Posted by: billpurdue | December 8, 2012

It might be good, but did you enjoy it?…

… that’s a question you might ask about the book I’ve just read, which is unlike anything I’ve ever read before. I can’t say truthfully that I enjoyed it. It’s Canada by Richard Ford. The reviews say how good the book is and how skilful a writer Richard Ford is, but don’t seem to mention anything about enjoyment of the book and that’s important to me.

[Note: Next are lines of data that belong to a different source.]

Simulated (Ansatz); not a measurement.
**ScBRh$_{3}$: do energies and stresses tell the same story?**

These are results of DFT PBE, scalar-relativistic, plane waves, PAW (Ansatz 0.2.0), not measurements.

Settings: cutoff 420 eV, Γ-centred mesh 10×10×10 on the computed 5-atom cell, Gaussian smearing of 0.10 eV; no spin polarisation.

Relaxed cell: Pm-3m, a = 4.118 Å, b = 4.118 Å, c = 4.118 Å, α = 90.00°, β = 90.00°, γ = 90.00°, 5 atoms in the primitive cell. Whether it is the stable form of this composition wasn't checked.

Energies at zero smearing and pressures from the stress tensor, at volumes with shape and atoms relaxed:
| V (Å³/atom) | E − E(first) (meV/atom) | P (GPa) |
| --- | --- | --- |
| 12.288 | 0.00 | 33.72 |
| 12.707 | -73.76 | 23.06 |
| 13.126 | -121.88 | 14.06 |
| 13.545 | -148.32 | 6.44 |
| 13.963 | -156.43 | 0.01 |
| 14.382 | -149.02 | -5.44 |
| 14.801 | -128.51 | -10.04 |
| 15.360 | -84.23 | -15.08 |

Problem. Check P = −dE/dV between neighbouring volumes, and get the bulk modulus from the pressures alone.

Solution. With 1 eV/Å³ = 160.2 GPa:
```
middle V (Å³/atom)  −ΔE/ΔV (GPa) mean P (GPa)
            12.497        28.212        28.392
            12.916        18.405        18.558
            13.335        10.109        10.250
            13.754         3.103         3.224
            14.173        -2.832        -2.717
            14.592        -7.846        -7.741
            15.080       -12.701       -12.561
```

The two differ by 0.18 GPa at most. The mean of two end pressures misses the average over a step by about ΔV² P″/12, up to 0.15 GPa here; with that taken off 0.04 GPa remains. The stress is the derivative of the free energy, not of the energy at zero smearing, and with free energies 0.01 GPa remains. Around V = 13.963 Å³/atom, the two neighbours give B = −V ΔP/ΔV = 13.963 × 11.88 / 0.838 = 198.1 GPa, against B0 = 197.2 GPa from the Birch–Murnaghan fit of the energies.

First a few words about the plot. The story is narrated by 66 year old Dell Parsons looking back on significant events in his teenage years, which shaped his life. He and his twin sister Berner had oddly matched parents – Bev, a former airman, now engaged on various illegal money making schemes involving the sale of beef and Neeva, a teacher, shy and artistic. Right at the beginning of the book Dell tells us that his parents will rob a bank and that there will be murders later on. Sure enough about 100 pages later his parents do devise a  scheme, full of flaws, to rob a bank. Not surprisingly they are later arrested and Dell and his sister are left to their own devices.

 Their mother, foreseeing their arrest, has arranged for Dell and Berner to be looked after by a friend somewhere further north – they don’t realise that this will be over the border in Canada. Berner decides to go it alone and disappears before their mother’s friend, Mildred Remlinger appears and drives Dell to a small town over the Canadian border to be cared for by her brother Arthur. Arthur turns out to be a strange man, stranger even than Dell’s father, and one who harbours a dark secret. And there, dear reader, I’m going to leave you : you’ll need to read the book to find out what happened later.

I was struck by a remark from the Guardian review of the book, which points out that “the narrative…takes a long time to catch fire”. Well put, but ‘catch fire’ is exaggerating a bit. In my view the plot doesn’t catch fire at all, but might get as far as smouldering. The events, such as they are, as well as the impact of events on Dell, are described in such fine detail that you can read several pages without anything significant happening. And yet, I felt I had to keep on reading. It certainly was not one of those stories that you don’t want to end and I was glad when I finished it. I don’t feel that I would want to read anything similar to Canada again. [Bloomsbury £18.99 9780747596602 – also available in paperback].


Now, for a change, a non-fiction title.  The second (2012) edition of Fragile Earth should in my opinion be recommended reading (or viewing, as it consists of mainly photographs) for, well, just about everyone on the planet. It looks at all the ways that the earth is changing, either because of earthquakes and other natural phenomena, or extreme weather, man’s manipulation of the earth’s resources and impact on the environment and several other factors


Whilst providing statistics about significant events in the recent past – volcanic eruptions, floods, wildfires and so on, there are many photographs showing the effects of nature and man on the earth. Some of the photographs are really amazing – for example a flood in Sindh, Pakistan caused spiders to make for the trees to avoid the water, resulting the trees being completely smothered in cobwebs. There are many ‘before and after’ photographs; there is a pair of photographs of the ‘bird’s nest’ Olympic stadium in Beijing, the first taken on a bad air pollution day on July 27th 2008 and the second about a week later when about a third of the city’s cars were taken off the roads and many heavily polluting building sites and factories were shut down.

[Collins £25 9780007455232]


I’m reading: A Room with a View by E M Forster – a timeless classic.